We Just Deleted 15% of Our Health Score. Here's Why Product Metrics Lie.

We shipped a five-dimension health score. A user spotted that one dimension was measuring our laziness, not theirs. So we deleted it.

Three weeks ago we shipped a feature. Last week, a user told us 15% of it was nonsense. Yesterday, we deleted that 15%. Here’s the lesson — and why I think most product metrics quietly do the same thing.

Three weeks is not a long life for a feature. Most of what we build at LocationCharter survives longer than that before it gets seriously challenged. This one didn’t. A user looked at it, paused for about ten seconds, and dismantled the math in a single sentence.

That sentence was right. We pulled out the offending dimension, redistributed its weight across the rest, dropped a database column, deleted an enum value, and shipped the change the same day. No fanfare, no rollback plan, no second-guessing. The feature is now objectively better, and we know exactly why.

This post is about what we built, what was wrong with it, and the pattern I keep seeing in product metrics across the industry — the one where a system quietly measures itself and presents the result as the customer’s reality.

What we built

A location health score. A single number between 0 and 100, with an A–F letter grade, shown as a circular widget on every location’s detail page and in the locations-list table.

The idea was simple. Customers managing Google Business Profile locations kept asking the same question in different forms: how am I doing? Not at the per-metric level — they could already see review counts, post frequency, photo categories, and so on. They wanted one number that summarized the lot. A starting point for a glance, a target for a quarter, a way to say “fix this one first” across a portfolio of locations.

So we built it with five dimensions:

DimensionWeight
Profile25%
Posts20%
Reviews25%
Photos15%
Freshness15%

Profile measured completeness — title, description, phone, website, primary category, hours, full address. Posts measured recency and variety. Reviews measured reply rate and average rating over the last 90 days. Photos measured category coverage and total count.

The fifth one — Freshness — was different. We’ll get to it.

The widget shipped. Customers liked it. A few asked us to expose it via the API so they could pull scores into their own reporting. Internally we considered it done.

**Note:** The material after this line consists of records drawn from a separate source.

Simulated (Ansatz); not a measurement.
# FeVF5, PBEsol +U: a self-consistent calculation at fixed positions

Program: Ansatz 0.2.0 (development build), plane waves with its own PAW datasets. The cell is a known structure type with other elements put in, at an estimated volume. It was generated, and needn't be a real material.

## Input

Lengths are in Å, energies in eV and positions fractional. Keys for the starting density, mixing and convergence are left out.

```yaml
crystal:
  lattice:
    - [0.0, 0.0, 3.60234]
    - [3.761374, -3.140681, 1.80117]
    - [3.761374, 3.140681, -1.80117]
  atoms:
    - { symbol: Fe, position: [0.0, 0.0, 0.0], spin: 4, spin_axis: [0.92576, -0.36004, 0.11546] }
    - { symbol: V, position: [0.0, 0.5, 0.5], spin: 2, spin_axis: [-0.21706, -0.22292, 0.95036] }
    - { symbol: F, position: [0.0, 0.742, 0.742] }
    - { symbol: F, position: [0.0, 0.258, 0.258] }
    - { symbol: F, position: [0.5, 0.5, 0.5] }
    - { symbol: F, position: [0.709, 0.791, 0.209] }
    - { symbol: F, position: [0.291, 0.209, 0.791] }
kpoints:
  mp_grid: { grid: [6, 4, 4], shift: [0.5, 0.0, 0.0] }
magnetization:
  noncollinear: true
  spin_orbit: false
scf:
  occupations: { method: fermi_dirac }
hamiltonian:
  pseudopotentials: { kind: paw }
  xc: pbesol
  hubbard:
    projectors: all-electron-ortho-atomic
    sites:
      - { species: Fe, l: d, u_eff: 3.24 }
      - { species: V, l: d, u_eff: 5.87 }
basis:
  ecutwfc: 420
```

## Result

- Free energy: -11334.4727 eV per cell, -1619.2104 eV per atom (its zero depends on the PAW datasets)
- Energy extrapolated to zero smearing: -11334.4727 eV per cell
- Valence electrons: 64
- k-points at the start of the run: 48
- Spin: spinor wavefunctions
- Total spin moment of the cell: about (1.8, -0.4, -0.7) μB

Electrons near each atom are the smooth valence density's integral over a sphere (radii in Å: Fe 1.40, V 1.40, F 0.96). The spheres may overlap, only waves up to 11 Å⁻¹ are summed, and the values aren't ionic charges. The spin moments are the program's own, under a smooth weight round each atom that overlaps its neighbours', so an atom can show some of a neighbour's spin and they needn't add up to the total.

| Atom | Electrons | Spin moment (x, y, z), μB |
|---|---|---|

The user comment that broke it

Then a user opened a chat with us. Verbatim, paraphrased only slightly:

“Stale data is already shown in the sync widget on the location card. It shouldn’t drag down the score the owner is trying to improve.”

Pause on that for a second. The “sync widget” he was referring to is a separate UI element on every location card — a small indicator that shows when our backend last synced data from the Google Business Profile API. It exists precisely so that customers know whether the numbers they’re looking at are fresh or stale. It’s a system-status surface. Honest, useful, unambiguous.

And we had also folded the same signal into the health score. Fifteen percent of the score was a dimension called Freshness, which checked whether metrics, posts, reviews, and media had been synced recently — within 3 days for metrics, within 24 hours for the others.

The user had spotted, in about ten seconds, that we were reporting the same operational signal in two places — once honestly, as a status, and once dishonestly, as a deduction from a score the customer was trying to improve.

We sat with that for less than a minute.

Why they were right

Here’s the thing about Freshness that took us those ten seconds to see and a follow-up cup of coffee to fully accept.

Freshness measured whether our backend cron had pulled the location’s data recently. Not whether the customer had done anything. Not whether their profile was complete, or their reviews were being replied to, or their posts were fresh. It measured our reliability and presented it inside a score they were trying to move.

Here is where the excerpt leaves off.